As such, Leedsfess has become a virtual saving grace for the influx of anonymous writers submitting their worries. But it seems pertinent to consider the other side of this new Leedsfess: its readers.


Whilst Leedsfess admins have vocalised their effort to regulate the volume of confessions detailing mental health problems, an overwhelming number of recent posts are still made up by weighty material. This kind of content will have an unavoidable consequence on the spirit of its audience, which is why the aforementioned phrase doomscrolling springs to mind. The surfeit of upsetting content on the page commands the attention of our innate negativity bias, inevitably speaking over any typical Leedsfess content about chunder charts or pesto pasta.

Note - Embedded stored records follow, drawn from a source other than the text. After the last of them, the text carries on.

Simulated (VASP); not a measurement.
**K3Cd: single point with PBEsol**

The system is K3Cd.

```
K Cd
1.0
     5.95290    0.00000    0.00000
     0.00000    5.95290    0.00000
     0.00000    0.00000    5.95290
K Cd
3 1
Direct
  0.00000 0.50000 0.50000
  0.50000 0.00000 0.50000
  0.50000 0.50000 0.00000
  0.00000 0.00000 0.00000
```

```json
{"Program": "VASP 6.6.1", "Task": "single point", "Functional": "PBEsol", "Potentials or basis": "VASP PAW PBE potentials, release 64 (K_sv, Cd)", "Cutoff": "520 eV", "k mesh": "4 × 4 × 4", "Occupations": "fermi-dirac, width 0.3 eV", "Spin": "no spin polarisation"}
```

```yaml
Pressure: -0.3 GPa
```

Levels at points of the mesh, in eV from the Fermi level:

Urban dictionary’s definition of doomscrolling warns readers: “The amount of time spent [doomscrolling] is directly proportional to how much worse you're going to feel after you're done.” Which prompts the question: what is the effect of consuming post after post on a Facebook page avalanched by confessions of personal distress?

Since its transformation into a curative vessel of anonymous outreach, Leedsfess has been a vital tool for the pollination of a sense of solidarity and reassurance in an increasingly online Leeds. What has always been a vibrant and engaged online community may simply be obliged to evolve in order to mirror this unstable student experience and submit to the remedial role that Leeds students have awarded it.